Now that I have the streets to run, I need the best set of routes to cover everything with minimal effort. I also want to enjoy the runs, so I optimize not just for full coverage but also for straighter paths, with each run averaging around 10 miles.

This mathematical problem is called the Multi‑constrained Geographic Arc Routing Problem (MC‑GARP).

Objective: Minimize the total number of runs needed to traverse every street in Astoria.

Constraints

  • Geographic Boundary Constraints: All route segments must remain within the defined Astoria polygons.
  • Distance Constraint: Each run should be between 8 and 12 miles, with an average of ~10 miles.
  • Coverage Requirement: Every street segment must be traversed at least once.
  • Connectivity Constraint: Routes can only use actual street intersections as waypoints.
  • Start/End Points: Each run must start at home and end at the gym.
  • Straightness Preference: Favor straight paths where possible.
  • Deadheading Minimization: Reduce the amount of backtracking (running without covering new streets).

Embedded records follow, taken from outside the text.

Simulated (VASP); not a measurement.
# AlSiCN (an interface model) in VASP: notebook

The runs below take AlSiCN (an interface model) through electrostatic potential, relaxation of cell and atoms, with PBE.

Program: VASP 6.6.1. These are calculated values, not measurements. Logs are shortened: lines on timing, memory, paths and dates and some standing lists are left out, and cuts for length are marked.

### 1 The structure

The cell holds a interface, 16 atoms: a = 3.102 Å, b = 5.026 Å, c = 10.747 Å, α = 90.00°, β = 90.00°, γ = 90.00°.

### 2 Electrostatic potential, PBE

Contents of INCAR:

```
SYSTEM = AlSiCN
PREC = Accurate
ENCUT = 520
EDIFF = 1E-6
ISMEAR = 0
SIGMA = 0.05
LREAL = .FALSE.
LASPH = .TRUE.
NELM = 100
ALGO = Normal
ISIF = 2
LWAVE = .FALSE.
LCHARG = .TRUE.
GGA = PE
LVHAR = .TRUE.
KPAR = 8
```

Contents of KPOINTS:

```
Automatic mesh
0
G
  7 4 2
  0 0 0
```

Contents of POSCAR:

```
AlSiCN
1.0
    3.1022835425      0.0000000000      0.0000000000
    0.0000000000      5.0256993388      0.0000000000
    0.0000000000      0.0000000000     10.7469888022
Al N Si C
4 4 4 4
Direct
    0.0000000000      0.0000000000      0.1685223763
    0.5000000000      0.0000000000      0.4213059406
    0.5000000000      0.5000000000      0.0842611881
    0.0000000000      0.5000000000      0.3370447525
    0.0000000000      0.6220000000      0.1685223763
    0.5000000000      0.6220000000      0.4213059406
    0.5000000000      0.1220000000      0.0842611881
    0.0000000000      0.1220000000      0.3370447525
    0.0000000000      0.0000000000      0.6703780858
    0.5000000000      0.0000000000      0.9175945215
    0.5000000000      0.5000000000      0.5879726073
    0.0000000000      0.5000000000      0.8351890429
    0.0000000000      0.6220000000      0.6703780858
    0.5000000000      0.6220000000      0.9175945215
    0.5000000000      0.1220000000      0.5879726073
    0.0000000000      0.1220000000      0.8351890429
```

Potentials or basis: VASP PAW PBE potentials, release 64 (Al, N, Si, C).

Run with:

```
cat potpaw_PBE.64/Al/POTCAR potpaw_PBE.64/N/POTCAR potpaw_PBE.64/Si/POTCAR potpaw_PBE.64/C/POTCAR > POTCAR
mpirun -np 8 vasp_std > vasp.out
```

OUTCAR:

Why this is computationally challenging: * Exponential solution space: With ~1,000 intersections in Astoria, possible routes grow exponentially. * Geometric validation: Each route segment requires polygon containment checks. * Multi-objective optimization: Balance coverage, distance, and boundary compliance. * Irregular geography: Astoria’s shape doesn’t partition cleanly into 8–12 mile zones.

Solution:

Phase 1: Graph Construction & Modeling

First, I transform the real-world map of Astoria into a graph: intersections are nodes and streets are weighted edges. I ensure every segment lies within the boundary. I also merge nearby vertices to reduce clutter and speed up downstream algorithms.

Show Code
# --- CLUSTER NEARBY VERTICES TO REDUCE CLUTTER ---

from sklearn.cluster import DBSCAN
import numpy as np

# Get node degrees to categorize intersections
degrees = dict(G_final_streets.degree())

# Categorize nodes by their degree (number of connections)
dead_ends = [node for node, degree in degrees.items() if degree == 1]
simple_paths = [node for node, degree in degrees.items() if degree == 2]
intersections = [node for node, degree in degrees.items() if degree >= 3]
major_intersections = [node for node, degree in degrees.items() if degree >= 4]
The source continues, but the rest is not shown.